Soon, though, all the children were gone and the house and grounds proved too much.

"I guess you could say the place outgrew us," said Mr. Sherrill, a mild-mannered man who will be 75 this summer.

Referring to the surrounding properties on Hither and Amy's Lanes, Mrs. Sherrill said, "All the places around us were groomed to the nines and we were doing all the work ourselves. Ed would start mowing and trimming Monday morning and by the time he'd finish he'd have to start all over again. It consumed our lives," Mrs. Sherrill said.

Compact But Flowing

In 1992 they put the house and some of the land on the market, and made plans to build on a half-acre parcel next door, one of three he kept for himself and his sons.

Mrs. Sherrill pored through shelter magazines, and found a design for a shingle-style cottage they both liked. They hired Ernie Dayton as contractor, started building in 1993, and moved in 1994.

The new house is compact at 1,473 square feet but the space flows remarkably well.

The entrance foyer, for instance, is minute, but, because it has a cathedra-height ceiling, it is not cramped. The off-center placement of the front door, adjacent to the second floor staircase, allowed this.

Open Plan

The 17-by-14-foot living room has built-in bookcases, a fireplace, and French doors that lead outdoors to a deck used for dining. The room connects to a kitchen and dining area in an open-floor plan. The master bedroom suite is downstairs and has a spacious compartmented bathroom with a linen closet.

Two more rooms upstairs flow off an open landing, an area Mr. Sherrill uses as an office. A naval architect and model boat builder, Mr. Sherrill has filled the space with nautical artifacts. Most treasured are models of two fishing trawlers that he owned in his early days as a commercial fisherman.

A two-car garage and a studio over it have replaced the workshop Mr. Sherrill had in the other house, where he once built furniture and overhauled boats. The couple shares the double-height studio, which was not in the original plans.

Shared Space

Mr. Sherrill builds his model boats here, and Mrs. Sherrill, a student of the American decorative arts, works on reverse paintings on glass and carefully stenciled trays. Her work requires a dust-free atmosphere, so Mr. Sherrill does all his sanding in the garage.

Spacious, sunny, and informal, the couple call the studio the FROG, (Favorite Room Over Garage). When children and grandchildren visit, everyone congregates here. Mrs. Sherrill misses the large living room of the old house, but says the studio makes up for it.
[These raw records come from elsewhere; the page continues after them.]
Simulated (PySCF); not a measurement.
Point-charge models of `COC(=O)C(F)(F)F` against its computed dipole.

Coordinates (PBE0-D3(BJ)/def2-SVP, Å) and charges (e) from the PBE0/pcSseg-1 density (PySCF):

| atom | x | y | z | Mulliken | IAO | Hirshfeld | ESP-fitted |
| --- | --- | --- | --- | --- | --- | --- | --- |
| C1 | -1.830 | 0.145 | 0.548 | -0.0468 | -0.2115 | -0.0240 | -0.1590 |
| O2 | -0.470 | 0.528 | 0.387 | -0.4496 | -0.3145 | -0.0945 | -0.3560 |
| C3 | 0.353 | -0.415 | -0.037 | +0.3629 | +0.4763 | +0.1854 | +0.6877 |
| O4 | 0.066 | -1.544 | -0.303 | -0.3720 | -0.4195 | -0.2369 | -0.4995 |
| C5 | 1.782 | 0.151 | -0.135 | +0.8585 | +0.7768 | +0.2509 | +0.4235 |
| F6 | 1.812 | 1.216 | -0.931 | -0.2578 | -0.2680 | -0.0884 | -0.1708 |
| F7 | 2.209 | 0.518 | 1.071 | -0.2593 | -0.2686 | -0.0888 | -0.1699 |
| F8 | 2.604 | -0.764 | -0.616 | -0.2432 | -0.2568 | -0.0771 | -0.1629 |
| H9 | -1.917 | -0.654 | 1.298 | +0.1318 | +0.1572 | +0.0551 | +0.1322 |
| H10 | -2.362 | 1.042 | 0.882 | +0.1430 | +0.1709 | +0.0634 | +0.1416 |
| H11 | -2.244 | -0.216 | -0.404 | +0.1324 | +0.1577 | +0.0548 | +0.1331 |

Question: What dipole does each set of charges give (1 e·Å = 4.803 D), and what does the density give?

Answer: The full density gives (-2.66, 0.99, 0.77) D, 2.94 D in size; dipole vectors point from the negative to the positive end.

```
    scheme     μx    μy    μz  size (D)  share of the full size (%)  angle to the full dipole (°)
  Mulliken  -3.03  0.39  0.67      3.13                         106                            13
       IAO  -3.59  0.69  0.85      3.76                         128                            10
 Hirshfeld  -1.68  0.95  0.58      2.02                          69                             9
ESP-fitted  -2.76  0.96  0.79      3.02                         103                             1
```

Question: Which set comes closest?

One of the reasons the scaled-down house is successful is that it is uncluttered.

Of the furnishings, Mrs. Sherrill said, "Everything was too oversized and there was too much of it so we gave almost everything to the children and started from scratch." This included a rare Dominy tall clock.

Family Matters

But many things remain to give the house character. Old photographs, drawings, plates, other things with a family connection hang on a wall. There is an old Dominy candlestand and a rope bed from Mrs. Sherrill's side of the family, Grandma Zenger's high chair is in the dining area, and old Sherrill Dairy milk bottles are in the mud room.

The kitchen has a special touch too. Mrs. Sherrill, who studied quilting, designed the tile work over the stove following an 18th-century basket pattern with a sawtooth edge. Old working decoys from both families sit on cabinet tops.

"Do you know what we did when we first met each other?" Mrs. Sherrill asked a visitor. "We both went home and consulted our copies of Jeannette Rattray's 'East Hampton History and Genealogies.' "

Simpler Life

Mrs. Sherrill is a 13th generation Edwards, a family which, like the Sherrills, was among the village's early settlers. Her husband is of the ninth generation of Sherrills here.

What delights the couple most is that Mrs. Sherrill's grandfather, Herbert Nathaniel (Captain Bert) Edwards, was a friend of Mr. Sher rill's father.

"Isn't that wonderful?" she asked.

"We're very happy here," said Mrs. Sherrill, who is 55 and recently retired from her part-time job at the East Hampton Main Street clothing shop Mark, Fore and Strike, where she designed the windows and interior displays.

"We wanted a simpler life."

Two errors crept into a prior column about the Seegal family's house in the Tyson compound on Further Lane, Amagansett. Perla Gray was a close family friend, not a niece, of Caroline Tyson and the name Baker was used inadvertently rather than Simons in one reference to the house.

The sentence should have read: "In 1991 the Simons house came back on the market and the Seegals leapt for it."